Sophomore Robby Chickering prepares to shoot an arrow at a target a few meters away during Track 2 P.E. Before Chickering and the rest of the class went up to shoot, Mennen gave instructions on whistle commands and how to shoot correctly.
Sophomore Robby Chickering prepares to shoot an arrow at a target a few meters away during Track 2 P.E. Before Chickering and the rest of the class went up to shoot, Mennen gave instructions on whistle commands and how to shoot correctly.
Kate Lichter

New P.E. teacher brings change to Track Two

When Dave Beason retired from his P.E. teacher position, Daniel Mennen was hired, bringing changes to Track 2 P.E. These changes include a new grading system with standards. In addition, Mennen’s Track 2 also has a written quiz over rules in each unit, or sport, the class covers.

One major change to Track 2 is the grading policy. With Mennen’s new system, certain things are now required to pass the class. One example Mennen gave was dressing out is mandatory, and not dressing out results in an automatic zero for the day. Mennen believes that problems like dressing out should of never been graded. “The old grading model allowed things to be graded that should not be, as they are more along the lines of  behavioral issues,” Mennen said.

Another change Mennen made was standards based grading. According to his Moodle page, there is no longer a point break down, but a letter grade system. For example, an “A” level grade shows that “Students consistently demonstrate ability to meet all daily practice criteria”. However a “C” level grade shows that “Students rarely demonstrate ability to meet daily practice criteria”. With this a letter will be issued as a score, instead of a point value. Instead of receiving a grade of “10/10” for daily work, the grade issued will be “A+”.

Along with daily work, there is also a written quiz. This is something Mennen refers to as a cognitive assessment, which is given on the iPad over the Socrative app. Mennen said that these quizzes are meant to re-enforce the rules of the game being played. “The biggest problem I observed with any game we played [last year] is that students don’t know the rules,” Mennen said. He hopes that students that know the rules will want to play more, even outside of class.
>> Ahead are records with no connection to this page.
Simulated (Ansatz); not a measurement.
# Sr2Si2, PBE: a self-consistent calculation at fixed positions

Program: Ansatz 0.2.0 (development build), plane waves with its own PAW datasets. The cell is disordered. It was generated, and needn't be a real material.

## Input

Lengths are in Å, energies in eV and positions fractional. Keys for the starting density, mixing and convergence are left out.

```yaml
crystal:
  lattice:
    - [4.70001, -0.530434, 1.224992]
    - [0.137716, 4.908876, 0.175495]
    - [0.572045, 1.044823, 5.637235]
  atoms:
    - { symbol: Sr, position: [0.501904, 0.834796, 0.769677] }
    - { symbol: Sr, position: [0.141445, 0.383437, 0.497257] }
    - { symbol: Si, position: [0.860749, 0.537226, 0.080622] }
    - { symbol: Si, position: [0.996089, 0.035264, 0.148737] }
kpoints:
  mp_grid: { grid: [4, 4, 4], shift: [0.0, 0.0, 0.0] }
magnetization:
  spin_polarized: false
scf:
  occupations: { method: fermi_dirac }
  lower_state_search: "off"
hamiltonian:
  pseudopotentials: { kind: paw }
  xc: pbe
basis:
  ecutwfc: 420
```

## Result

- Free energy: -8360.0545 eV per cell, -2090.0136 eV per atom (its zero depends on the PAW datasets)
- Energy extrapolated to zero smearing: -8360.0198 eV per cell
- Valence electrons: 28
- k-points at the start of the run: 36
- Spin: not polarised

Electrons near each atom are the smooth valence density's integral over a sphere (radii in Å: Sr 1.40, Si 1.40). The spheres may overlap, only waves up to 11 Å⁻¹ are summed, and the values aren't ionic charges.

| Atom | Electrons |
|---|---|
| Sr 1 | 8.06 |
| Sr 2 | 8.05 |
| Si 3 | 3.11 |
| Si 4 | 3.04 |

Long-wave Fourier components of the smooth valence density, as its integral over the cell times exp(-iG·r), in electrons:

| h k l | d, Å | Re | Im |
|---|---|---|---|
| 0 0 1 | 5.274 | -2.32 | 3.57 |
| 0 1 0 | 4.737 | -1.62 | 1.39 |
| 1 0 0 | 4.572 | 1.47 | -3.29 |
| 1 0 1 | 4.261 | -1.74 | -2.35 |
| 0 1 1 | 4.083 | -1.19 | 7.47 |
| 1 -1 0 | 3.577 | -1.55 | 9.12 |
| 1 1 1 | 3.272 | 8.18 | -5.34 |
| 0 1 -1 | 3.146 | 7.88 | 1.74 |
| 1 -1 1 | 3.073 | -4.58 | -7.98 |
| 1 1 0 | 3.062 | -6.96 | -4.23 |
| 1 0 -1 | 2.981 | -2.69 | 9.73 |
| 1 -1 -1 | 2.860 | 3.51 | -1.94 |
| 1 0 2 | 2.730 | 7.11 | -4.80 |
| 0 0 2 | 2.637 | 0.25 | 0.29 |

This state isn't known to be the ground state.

Such quizzes have came with much controversy. While Mennen points out that he provides a study guide and students can reassess on the quiz if they do poorly, students have not been so keen on the new changes.

Sophomore Howie Butler likes Track 2 overall, and enjoys the change from middle school PE. However, he has run into frustrations with the quizzes. “The questions are misleading and confusing to the answer, but other then that I really can’t complain,” Butler said. He also thinks that because of the addition of the quizzes, a higher credit should be issued for PE.

Other students that had Track 2 last year do not like the change. Senior Jared Boldridge is one one them. “[Track 2] was fun last year, it’s not anymore,” Boldridge said. He believes that the seemingly more intense workout might have an effect. “[Last year] was more chill, it was not as much try hard as it was this year,” Boldrige said. In terms of the assessments, Boldridge thinks that the quizzes are reasonable. “They are fair, I don’t study for them and that’s my fault,” Boldridge said.

The reactions from students to the change is noticeable from Brian Lutter, the other Track 2 P.E. instructor, who unlike Mennen, does not assess students in his classes. “I think the frustration is that we are raising expectations,” Lutter said. “PE in the past has not had that high expectations.” Lutter also believes that the assessments are being blown out of proportion, and students need to give this time. “I don’t think any teacher wanting to change expectations is a bad thing,” Lutter said. 

Both Lutter and Mennen agree that P.E. is no different then other classes, in regards that assessments should track students learning. “Let’s say that I see or observe you in another class working on homework, but how do I know that you understand it?” Mennen said.

Lutter and Mennen also agree that a change is necessary to not just Track 2, but P.E. as a whole. With that, Mennen’s Track 2 serves as a pilot program, and nothing is set in stone. One thing they are not willing to do is to prevent change. “If we continue to do what we have always done, we will get the results in the past,” Lutter said.